Extraordinary Images From Ordinary Places

My wife, Allison and I were driving the hills around East Barnard, Vermont, when she suddenly yelled for me to stop. Coming around a corner on a dirt road, she had spotted an unusual double-peaked barn.

By getting right down at the water surface, we could see the barn reflected in a small pond in front of it. We used a 24mm lens with a blue-yellow filter, to enhance the blue of the pond, while not polarizing out the barn’s reflection in the water. A very small lens aperture ensured everything would be in focus.

To add to our satisfaction in finding this shot, no photographic guide we’d found so far had featured it. However, we found a book in Woodstock, Vermont, the following week, entitled “Barns of New England” … and this barn was featured on the front cover!

Later, we determined that, if you approached the barn from the “wrong” direction, you didn’t see this shot at all … you have to come down the road in the right direction, to see it revealed in front of you.

The day was sunny and clear, the morning light superb. My wife Allison and I packed tripods and camera bags and headed down to the Lake Ontario shore. When we arrived at our sailing club, we found the usual collection of sailing dinghies and dollies, up to their collective hips in two feet of snow. It was early February.

I’ve spent many hours of warm-weather time at that club, sailing my fourteen-foot sloop-rigged dinghy in Toronto’s harbor waters. Of course, I’ve done a lot of shooting there, as well, garnering the usual summer shots of sailboats and sailors, hulls and halyards. However, I’d never been there in the winter just after a blizzard blew through. My wife and I discovered a whole new world of smooth, rounded shapes emerging from snowdrifts, favorite summer toys lying abandoned in the storm, and rows of sleek craft waiting, covered in colorful canvas. Allison’s artistic juices began to flow at once, and we were soon hunkered down over our tripods, exchanging creative ideas. This entire experience of becoming visually excited by a very familiar environment simply because the season was “wrong” started me thinking: “How many other familiar places are waiting to present great new photographic opportunities?”

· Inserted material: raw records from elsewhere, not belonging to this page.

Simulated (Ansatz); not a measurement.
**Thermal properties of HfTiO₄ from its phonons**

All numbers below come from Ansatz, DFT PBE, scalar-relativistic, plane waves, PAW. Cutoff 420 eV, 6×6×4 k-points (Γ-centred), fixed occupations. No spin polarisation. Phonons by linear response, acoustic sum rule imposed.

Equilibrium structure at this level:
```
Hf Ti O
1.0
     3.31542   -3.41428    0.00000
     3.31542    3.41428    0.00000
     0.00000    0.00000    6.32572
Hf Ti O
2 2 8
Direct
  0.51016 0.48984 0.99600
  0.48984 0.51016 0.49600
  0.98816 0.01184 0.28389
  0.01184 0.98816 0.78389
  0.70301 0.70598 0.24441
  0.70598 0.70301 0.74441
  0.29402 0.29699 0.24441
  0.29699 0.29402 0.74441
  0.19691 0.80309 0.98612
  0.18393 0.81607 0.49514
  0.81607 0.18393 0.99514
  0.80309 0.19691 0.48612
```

When I thought about it, I realized opportunity is simply a matter of mindset. As Allison constantly tells me, you have to think like a tourist (and view your surroundings through a visitor’s eyes), even when you’re in your hometown–especially when you’re in your hometown! That’s the first rule of opportunity. It has served me well for two decades of freelance travel journalism.

While you’re thinking like a tourist, you’ll realize that every exotic place you’ve ever visited or wished to visit is “ho-hum” to many people. They’ve lived there for years, seen it all, and would love to visit some other exotic place. If you work from the idea that “exotic” describes any place you’ve never seen, you soon realize that every place is exotic, if you just put yourself into the mind of a first-time visitor.

For example, we live in Toronto, a wonderful place for sailing and bicycling with a variety of live theatre, a constantly changing collection of excellent restaurants, and so much green space that you can easily pretend you live in the country. I suspect that there are hordes of folk out there who would love to visit Toronto and think of it as an exotic location. For us, it’s familiar ground, but I have a large carousel full of my favorite Toronto photography, backed up by a large archival 3-ring binder, and I am constantly adding to the collection.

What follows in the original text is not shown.